16 Oct 2010
The battle has been raging in Scotland for hundreds of years and once was fought with clubs, staves and other weapons.
Now it appears a war of words in a court of law will be required to settle a dispute that is one of the most enduring in this country’s history – ownership of the land.
The Hill of Alyth is an unlikely battleground but the tangled history of land ownership in this part of Perthshire between Kirriemuir and Blairgowrie serves to demonstrate how, despite land reform, this remains a controversial and convoluted matter, possibly involving the use of a seven-figure sum of public money.
Andy Wightman, the leading land reform campaigner, has uncovered documentary evidence to show that Scottish ministers paid nearly £3 million of public money to buy land at the Hill of Alyth – despite half of the land never belonging to the sellers.
It is common land, which the community had tried to defend for generations, on one occasion in the 18th century with “clubs and staves and other weapons”. In 1949 more than 500 turned out to take direct action. They cut down fences that had been put up on land they believed had been theirs for 600 years.
In his new book, The Poor Had No Lawyers, being serialised by The Herald and Sunday Herald, Mr Wightman traces how in the 1920s one of Scotland’s oldest aristocratic families assumed it could include parts of this land with its neighbouring properties, near the village of Alyth.
The author reveals that in 1977, when the Earl of Airlie’s trustees came to sell two parcels of this common land, they admitted in the deed of sale they had never claimed the disputed area they were selling on the Hill of Alyth was part of their property. They simply claimed it could be “construed” to be.
They also conceded in the deed “we or our predecessors in title have at various times disponed [made over or conveyed legally] parts of the subjects known as The Hill of Alyth to which we or they may have had a right but granted no warrandice [legal guarantees, including that the seller can validly transfer ownership]”.

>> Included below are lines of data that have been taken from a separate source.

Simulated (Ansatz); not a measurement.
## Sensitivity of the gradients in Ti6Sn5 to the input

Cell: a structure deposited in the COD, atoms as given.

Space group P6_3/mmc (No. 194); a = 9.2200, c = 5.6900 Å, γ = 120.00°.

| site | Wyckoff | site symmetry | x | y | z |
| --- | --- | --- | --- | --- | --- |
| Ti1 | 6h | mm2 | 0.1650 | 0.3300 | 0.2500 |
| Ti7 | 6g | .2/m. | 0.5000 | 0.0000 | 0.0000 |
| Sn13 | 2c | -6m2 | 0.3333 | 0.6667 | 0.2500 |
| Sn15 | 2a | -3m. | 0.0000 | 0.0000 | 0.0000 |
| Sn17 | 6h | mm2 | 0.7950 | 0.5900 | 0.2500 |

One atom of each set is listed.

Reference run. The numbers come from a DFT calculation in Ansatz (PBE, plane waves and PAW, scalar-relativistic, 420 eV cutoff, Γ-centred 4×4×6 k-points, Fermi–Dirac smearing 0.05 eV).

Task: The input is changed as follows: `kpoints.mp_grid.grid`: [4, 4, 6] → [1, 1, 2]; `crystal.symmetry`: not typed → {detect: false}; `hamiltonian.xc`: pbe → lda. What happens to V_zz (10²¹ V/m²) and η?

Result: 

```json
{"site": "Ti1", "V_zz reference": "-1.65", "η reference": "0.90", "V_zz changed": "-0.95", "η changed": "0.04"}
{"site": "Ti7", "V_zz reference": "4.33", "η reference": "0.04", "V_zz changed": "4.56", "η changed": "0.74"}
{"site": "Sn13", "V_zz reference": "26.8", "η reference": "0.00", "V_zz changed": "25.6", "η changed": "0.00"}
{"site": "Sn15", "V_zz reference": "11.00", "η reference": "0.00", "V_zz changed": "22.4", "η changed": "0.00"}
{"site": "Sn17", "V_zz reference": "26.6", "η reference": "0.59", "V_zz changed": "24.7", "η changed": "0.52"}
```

So, despite not being able to prove they owned it, they sold it to another landowner who then sold it to the Scottish Government, whose lawyers approved the purchase.
In 1998 leading estate agents FPD Savills marketed another part of the common land on the Hill of Alyth as part of a farm for sale and were completely frank that the sellers could not prove they owned it.
According to the particulars, they had acquired title “from previous heritable proprietors to the Hill of Alyth without warrandice. The purchaser will be given title to the hill on the same terms.”
Mr Wightman believes the Hill of Alyth is one of a multitude of cases where common land was taken by private landowners, but without anyone acting illegally; their actions having been legitimised by laws from the 17th century.
He claims that for the past 900 years, common land has been “legally stolen” in this way, with property law serving the interests of the powerful. He believes the Hill of Alyth is the perfect modern example of this: “The whole point is that it is legal, but it clearly shouldn’t be.”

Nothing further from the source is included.